Testing Behaviour-Based Authentication

Stephan Schultz
Apr 6, 2018 · 6 min read
Image for post
Image for post
Pre-release build of the BAuth app

Insights into how we measure the performance of BAuth, the new authentication method in development at neXenio in cooperation with the Bundesdruckerei and the Hasso Plattner Institute. If you haven’t heard of BAuth before, you may want to start with this overview post.

As you might have guessed, the performance of BAuth is key. If it’s not capable of distinguishing users, it’s not applicable for being used as an authentication factor. We need to make sure that our classifiers operate at the lowest possible time and space complexity while keeping the error rate close to zero.
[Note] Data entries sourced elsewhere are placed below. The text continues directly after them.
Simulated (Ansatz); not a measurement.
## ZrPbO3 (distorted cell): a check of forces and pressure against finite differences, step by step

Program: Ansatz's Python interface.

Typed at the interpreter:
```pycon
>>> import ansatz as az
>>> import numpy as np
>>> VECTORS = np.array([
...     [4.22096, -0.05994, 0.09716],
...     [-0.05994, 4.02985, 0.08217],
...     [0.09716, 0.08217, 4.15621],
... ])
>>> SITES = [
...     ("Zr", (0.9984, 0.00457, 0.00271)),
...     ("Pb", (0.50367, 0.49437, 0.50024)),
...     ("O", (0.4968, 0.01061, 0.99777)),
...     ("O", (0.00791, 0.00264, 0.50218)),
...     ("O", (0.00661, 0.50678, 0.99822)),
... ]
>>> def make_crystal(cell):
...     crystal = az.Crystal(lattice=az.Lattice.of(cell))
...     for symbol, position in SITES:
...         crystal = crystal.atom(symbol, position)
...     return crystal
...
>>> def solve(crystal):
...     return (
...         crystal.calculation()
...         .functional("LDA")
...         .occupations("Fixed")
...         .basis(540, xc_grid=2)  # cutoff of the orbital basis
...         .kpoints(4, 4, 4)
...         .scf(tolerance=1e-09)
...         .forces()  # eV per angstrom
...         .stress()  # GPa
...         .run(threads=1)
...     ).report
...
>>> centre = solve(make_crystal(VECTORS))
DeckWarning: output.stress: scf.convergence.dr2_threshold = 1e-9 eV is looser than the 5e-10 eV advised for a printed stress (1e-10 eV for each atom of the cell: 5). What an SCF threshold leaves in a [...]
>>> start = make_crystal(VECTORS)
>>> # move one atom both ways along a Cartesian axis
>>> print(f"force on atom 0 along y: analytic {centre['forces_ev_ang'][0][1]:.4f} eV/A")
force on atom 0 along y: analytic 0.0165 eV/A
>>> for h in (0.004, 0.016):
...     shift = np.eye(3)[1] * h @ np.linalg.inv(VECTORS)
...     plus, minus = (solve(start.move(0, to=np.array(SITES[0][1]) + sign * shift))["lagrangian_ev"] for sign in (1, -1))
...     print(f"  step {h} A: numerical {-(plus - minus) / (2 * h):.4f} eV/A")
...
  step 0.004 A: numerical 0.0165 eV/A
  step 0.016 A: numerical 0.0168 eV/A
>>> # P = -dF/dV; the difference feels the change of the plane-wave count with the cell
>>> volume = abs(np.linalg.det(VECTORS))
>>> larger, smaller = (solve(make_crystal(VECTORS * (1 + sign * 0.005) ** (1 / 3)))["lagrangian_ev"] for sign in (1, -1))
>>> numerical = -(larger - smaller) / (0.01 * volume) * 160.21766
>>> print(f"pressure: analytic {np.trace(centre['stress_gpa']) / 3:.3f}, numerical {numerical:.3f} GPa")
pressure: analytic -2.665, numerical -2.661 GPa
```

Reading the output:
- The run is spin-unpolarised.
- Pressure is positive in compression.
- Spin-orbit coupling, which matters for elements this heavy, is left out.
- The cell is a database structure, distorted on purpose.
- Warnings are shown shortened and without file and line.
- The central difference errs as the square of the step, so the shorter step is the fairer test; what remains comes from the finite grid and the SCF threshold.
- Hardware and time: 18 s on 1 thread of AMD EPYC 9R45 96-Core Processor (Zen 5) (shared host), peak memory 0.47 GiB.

As mentioned in the last post, there are strict privacy requirements that BAuth has to fulfill. We enforce that no personal data ever leaves the user’s device, for obvious reasons.

Image for post
Image for post
BAuth’s opt-in preference to share data, available in pre-release builds

Privacy as requirement adds complexity for machine learning. This is referred to as one-class classification and means that we can only use data from one user for training, while not being able to compare to data of other users. The fact that we don’t have access to our users data makes it hard to evaluate the performance of our classifiers:

  • How well are they trained?
  • How well can they detect the real user (true positives)?
  • How well can they detect fraud (true negatives)?

Test Environment

Of course we have unit tests to make sure that our algorithms work as intended. But unit testing single methods doesn’t help us verifying how the whole systems works together. This would require simulating user behaviour over time in order to see how BAuth operates. So we’ve spent a whole lot of time to set up a quite fancy way to do just that:

BAuth aggregates sensor data from the device’s hardware sensors in the background. This data is used for feature extraction. We have development and pre-release builds of the app that allow us to record and export this raw data if some given conditions are met. We thus have recordings from different users that contain samples of them performing some given activities unsupervised.

Image for post
Image for post
A recording of raw sensor data while a user was walking

We can use these recordings in our test environment. We trick the system into thinking that the previously recorded sensor data is currently being aggregated, simulating the exact same behaviour that was performed during recording.

We remap the timestamps of the recorded data and use Robolectric to mock the system clock, allowing us to replay minutes of recording in just a few milliseconds.

Now that we have some real sensor data in our test system, we let it operate just as it would on a real device. Features are being extracted, classifiers are being run, data is being persisted. All the good stuff that we want to see happening.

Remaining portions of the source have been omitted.